[OpenAFS] mysterious afs fileserver issue

25 Oct 2001 14:14:53 +0200

"Nicholas Basila" <nbasila@bottlecapnotes.com> writes:

>     Today we had serious problem with our AFS cell. We're running
> OpenAFS 1.1.1a on three sun E220s (all running Solaris 7, 64 bit). We
> have several sparc boxes (all Ultra 10) running the AFS client (1.1.1a).
> For the last couple of days, they've been experiencing high loads ...
> init is taking more processor time than normal. We were in the process
> of tracking down the problem when suddenly, one of our three AFS servers
> (the control server, actually) had a fileserver process using about 97%
> of the cpu. The load jumped up rather high. We don't have many users on
> that server, maybe 20. I tried to restart the bos server and all the
> other servers on it, but it would hang trying to stop it. I ended up
> doing a shutdown -i6, but that also hung (trying to stop AFS, I would
> imagine). I ended up sending it into PROM from the serial console and
> synched and rebooted. The server is fine now (after it ran a salvage
> operation on its AFS partition), and the clients don't seem to be
> experiencing quite the load they were before. I didn't see anything
> noticeable in any of the AFS or system logs. Has anyone experienced
> anything like this?

I have seen this on TransARC-servers about 1 year ago, i belived they
fixed the bug, may this is a new one. In our case a very old
version(that was never released) of the arla-client triggerd the bug.

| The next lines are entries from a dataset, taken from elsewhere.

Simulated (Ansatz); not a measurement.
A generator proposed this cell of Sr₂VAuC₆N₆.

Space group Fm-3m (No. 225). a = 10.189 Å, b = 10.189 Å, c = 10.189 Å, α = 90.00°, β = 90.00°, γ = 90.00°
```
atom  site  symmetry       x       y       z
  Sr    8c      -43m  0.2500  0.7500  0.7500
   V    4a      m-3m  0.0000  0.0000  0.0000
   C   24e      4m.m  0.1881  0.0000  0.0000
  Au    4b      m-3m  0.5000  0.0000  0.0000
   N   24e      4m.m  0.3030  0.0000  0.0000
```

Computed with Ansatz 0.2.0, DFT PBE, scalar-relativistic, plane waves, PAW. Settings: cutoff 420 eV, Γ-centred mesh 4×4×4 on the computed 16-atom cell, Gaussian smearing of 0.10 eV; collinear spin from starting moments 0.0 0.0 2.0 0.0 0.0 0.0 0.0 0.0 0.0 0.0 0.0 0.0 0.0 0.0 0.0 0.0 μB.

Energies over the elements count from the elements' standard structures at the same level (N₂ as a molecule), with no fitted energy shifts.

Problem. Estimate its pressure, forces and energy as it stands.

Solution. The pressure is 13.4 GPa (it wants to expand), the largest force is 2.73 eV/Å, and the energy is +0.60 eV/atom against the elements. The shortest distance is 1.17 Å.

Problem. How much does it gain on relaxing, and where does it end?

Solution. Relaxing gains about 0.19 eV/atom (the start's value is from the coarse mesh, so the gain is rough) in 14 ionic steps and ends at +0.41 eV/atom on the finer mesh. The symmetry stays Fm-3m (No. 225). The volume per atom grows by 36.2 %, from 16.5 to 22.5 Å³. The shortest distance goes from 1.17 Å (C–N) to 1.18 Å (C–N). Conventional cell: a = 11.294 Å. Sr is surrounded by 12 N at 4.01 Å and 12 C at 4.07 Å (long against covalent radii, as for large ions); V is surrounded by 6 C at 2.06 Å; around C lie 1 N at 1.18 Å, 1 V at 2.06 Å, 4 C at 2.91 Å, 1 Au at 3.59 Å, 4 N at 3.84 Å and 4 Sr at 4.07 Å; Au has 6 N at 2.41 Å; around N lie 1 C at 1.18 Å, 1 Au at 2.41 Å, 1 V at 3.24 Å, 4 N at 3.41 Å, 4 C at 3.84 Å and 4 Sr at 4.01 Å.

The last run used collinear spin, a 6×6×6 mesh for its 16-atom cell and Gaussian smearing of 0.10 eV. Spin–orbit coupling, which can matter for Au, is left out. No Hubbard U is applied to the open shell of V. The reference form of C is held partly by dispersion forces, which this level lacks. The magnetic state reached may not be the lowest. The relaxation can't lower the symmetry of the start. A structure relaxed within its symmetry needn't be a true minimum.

However insted of breaking out into prom you should do the following:

1) Be sure that the fileserver is really hang and not doing anything
   usefull!!!
2) Kill it (kill -1 <pid of fileserver>) or harder, kill -9 <pid of
   fileserver>

This saves your from rebooting the mashine, it also saves you from
doing fsck, however the "bosserver" will after you killed the
fileserver automaticly start "salvage" and after that a new
fileserver, the salvage kan take from a few seconds up to hours, on my
(pretty slow) filerserver with over 10.000 volumes it takes about
15-20 minutes.

It would of course be great to enable logging (kill -TSTP <filserver>
3 times), and dump all its internal datastructureres (kill -XCPU
<fileserver>) and send the logfiles (or pointers to them) to this
mailinglist so we can find the bug.

/Jimmy